Setting up board meeting minutes that protect your association
Meeting minutes are the cheapest and most powerful piece of legal protection an HOA or COA board owns. Done right, they document the board's diligence, support the business-judgment defense, and end most records-inspection disputes before they start. Done poorly, they become the plaintiff's exhibit A in the lawsuit that ought to have been defensible.
This article walks through what good minutes look like, what they should and should not include, and the structural mistakes that cost associations real money.
What the statutes actually require
Florida Statute 718.111(12) (condominiums) and 720.303(4) (HOAs) require boards to maintain official records that include written minutes of all meetings of the board and the members. Chapter 617.1601 layers a corporate-law baseline on top of that. None of these statutes prescribe a specific minute format. They require minutes to exist, to be accessible to members on request, and to be retained at least seven years.
The flexibility is the problem. Boards reading the statute literally produce two failure modes: minutes that are too thin to be useful, or minutes that are too detailed and create unnecessary exposure.
The structural rule: minutes record actions, not arguments
A good set of minutes records, for each agenda item:
- The item discussed (one line)
- The motion made (verbatim or near-verbatim)
- The vote (who moved, who seconded, the vote tally with names)
- The action taken or not taken
A good set of minutes does not record:
- Verbatim debate
- Director X's view that director Y is an idiot
- Speculation about why a vendor missed a deadline
- The board's legal strategy in pending litigation (executive session)
The board is a deliberative body. Deliberation belongs in the meeting room. The record reflects what the body did, not the personalities and opinions that produced the result. Detailed debate transcripts get used against the association in litigation; recorded actions almost never do.

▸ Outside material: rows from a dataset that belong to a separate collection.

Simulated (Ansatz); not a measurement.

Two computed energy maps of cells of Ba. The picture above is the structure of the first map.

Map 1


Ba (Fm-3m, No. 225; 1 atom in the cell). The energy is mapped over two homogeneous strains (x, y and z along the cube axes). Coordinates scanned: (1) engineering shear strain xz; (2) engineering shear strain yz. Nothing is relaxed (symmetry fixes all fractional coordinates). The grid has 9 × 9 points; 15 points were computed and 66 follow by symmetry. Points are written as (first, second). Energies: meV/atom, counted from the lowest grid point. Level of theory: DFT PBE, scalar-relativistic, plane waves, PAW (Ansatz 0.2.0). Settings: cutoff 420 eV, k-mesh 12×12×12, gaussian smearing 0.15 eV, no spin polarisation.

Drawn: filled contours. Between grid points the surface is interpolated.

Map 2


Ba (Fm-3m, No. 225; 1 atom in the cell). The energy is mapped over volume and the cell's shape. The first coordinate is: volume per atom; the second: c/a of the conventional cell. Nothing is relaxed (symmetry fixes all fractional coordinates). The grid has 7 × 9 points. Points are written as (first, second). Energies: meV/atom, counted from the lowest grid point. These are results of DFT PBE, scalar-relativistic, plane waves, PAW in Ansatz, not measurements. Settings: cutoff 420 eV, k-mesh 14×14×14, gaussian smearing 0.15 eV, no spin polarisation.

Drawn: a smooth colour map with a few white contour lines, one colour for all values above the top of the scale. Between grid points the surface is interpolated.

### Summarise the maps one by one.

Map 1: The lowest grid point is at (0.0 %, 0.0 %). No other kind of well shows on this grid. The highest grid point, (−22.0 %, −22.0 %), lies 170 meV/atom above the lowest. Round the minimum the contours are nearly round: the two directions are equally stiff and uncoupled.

Executive session and how to keep it out of the open minutes
Florida law allows board executive sessions for: discussion with the association's attorney about pending or threatened litigation, and personnel matters involving named employees. Discussion of vendor pricing, member complaints, or capital projects does not qualify for executive session and must be in the open minutes.
When the board legitimately convenes in executive session, the open minutes should record only:
- The fact that the board entered executive session
- The narrow basis (consultation with counsel re: pending litigation, or personnel matter)
- The time entered and exited
- Any action that was ratified back into the open meeting after the session
The executive-session discussion itself is not in the minutes. The privilege depends on keeping it out.
Documenting the diligence
The business-judgment defense (and the volunteer-director immunity under Florida Statute 617.0834 and the chapter-specific overlays) protects a board that acts in good faith on informed deliberation. Minutes are how you prove "informed deliberation."
For consequential decisions — adopting the budget, awarding a major contract, approving a special assessment, hiring counsel — the minutes should record:
- The materials the board reviewed (engineer's report, attorney memo, three competitive bids)
- Who presented them
- That directors had opportunity to ask questions
- The motion as voted
Three lines suffice. "The board reviewed bids from ABC Roofing ($X), Acme Roofing ($Y), and Best Roofing ($Z), heard a recommendation from the property manager, asked questions, and voted to award to Acme Roofing for $Y." That single sentence is what your defense counsel reaches for when the losing bidder sues.
Conflict-of-interest documentation
When a director has a personal financial interest in a board decision, the minutes must record the disclosure and the recusal. Florida Statute 617.0832 requires it; the chapter-specific overlays reinforce it.
Format:
"Director Jones disclosed a personal financial interest in the agenda item (her husband owns ABC Roofing, one of the bidders). Director Jones recused from the discussion and the vote. The remaining four directors voted unanimously to award to Acme Roofing."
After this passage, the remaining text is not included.